WHILE many persons will talk smack about how seemingly incompatible the relationship was of the late singer Whitney Houston and 'bad boy' Bobby Brown, psychologist Dr Leahcim Semaj said 'good girls' falling for 'bad boys' is a universally well established phenomenon that is also very common in Jamaica.
"It's a complex but very common phenomenon," Semaj told All Woman. "Women love challenges and the 'good girls/bad guys' is a kind of challenge."
The challenge, he said, is that women will get with these men with the hope of changing them.
Semaj said typically it's the good girls who choose the bad boys because of the way they make them feel.
"He makes her feel very special and she is fascinated by him, and she feels needed," he explained. "She will try to change him because no matter how bad a man is, there are women who will feel they can turn him around. The woman feels that once he experiences her, he can't go back."
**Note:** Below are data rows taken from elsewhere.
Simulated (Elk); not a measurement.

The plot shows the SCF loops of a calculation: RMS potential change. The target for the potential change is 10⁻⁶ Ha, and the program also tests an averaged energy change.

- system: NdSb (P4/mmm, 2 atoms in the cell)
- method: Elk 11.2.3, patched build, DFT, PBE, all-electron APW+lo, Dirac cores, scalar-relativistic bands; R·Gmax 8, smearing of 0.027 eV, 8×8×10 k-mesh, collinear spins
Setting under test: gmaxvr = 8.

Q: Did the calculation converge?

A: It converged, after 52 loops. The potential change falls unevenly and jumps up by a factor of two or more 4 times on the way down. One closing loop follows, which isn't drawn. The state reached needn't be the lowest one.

In using the case of singers Rihanna and Chris Brown's union, Semaj said it is expected that the two will definitely be a couple again soon, as for her to walk away from the man who physical abused her would be her acceptance that she is not good enough for him and so she has to prove to herself that she is the best.
"For her to be able to walk away and move on with her life, she has to accept that she failed, that she was not attractive enough, that she was not good enough, that she was not special enough to make him into what she wanted. So it's that ultimate challenge," the psychologist explained.
He said that whenever a good girl gets drawn into a relationship with the attraction being the 'bad man' persona, and gets sucked into that relationship, then she literally has to see it through to the end because she is almost afraid that if she moves on the record will show that she was not good enough to tame him.
Many good girls both locally and internationally have found themselves getting out of dysfunctional relationships only to return to them.
Throughout Bobby Brown's legal troubles for everything ranging from domestic abuse to drunk driving, Houston stayed, publicly declaring that people had no idea of the sweet, gentle, quiet person Brown was.
"It was mad, it was crazy," Houston told talk show host Oprah Winfrey in a 2009 interview. "At home he was very much the father, very much the man; he was very much in control. I liked that," she said.
"[Me with him] that was the passionate me, that woman -- I liked that. We had fun. He was fun. He taught me how to dance, how to move my hips... I would describe it as passion -- it was crazy love, passionate, exciting."
Said Semaj: "We on the outside feel 'how could she be so stupid to go back to him, look how the man treats her' and so on, but it's the opposite, if she walks away she would have accepted that she could not attract him, she could not make him into what she wanted, she was not special enough for him, so she is sucked back in. She found him exciting in the beginning, she found him a challenge."
Semaj said a typical bad boy is attractive, intriguing, challenging, and exciting and will go above and beyond in pursuing the good girl in a way that other men would not, and will go flat out to do everything to get her because he has nothing to lose.
Not many people can understand the magnetic appeal of rapper Lil Wayne, who has been in and out of jail, but he manages to attract and make babies with some of the most beautiful women. And the attraction started long before he made millions -- his first child was born when he was 15.
He has since bedded many beautiful, 'good girls', including actress Lauren London and singer Nivea.
Said Semaj: "The biggest challenge and prize for him is an attractive woman and so he sets out for her and now that he gets in, she now has to prove that she was not just a one night stand; she has to prove that no man can just walk away from her... And so she will see the flaws but she overlooks them and says she just needs to do what she does best and do it even better."
He said oftentimes these men have some kind of addiction, whether it is alcohol, drugs, smoking, violence or some emotional scar.
"He is bruised," Semaj said. "To a large extent he is somewhat of a psychopath. It is not a balanced relationship from day one but one that is intended to exploit. As she finds out about it, many times she is not able to walk away because she has invested too much and she would have to admit to herself and others that she was not good enough to tame this man."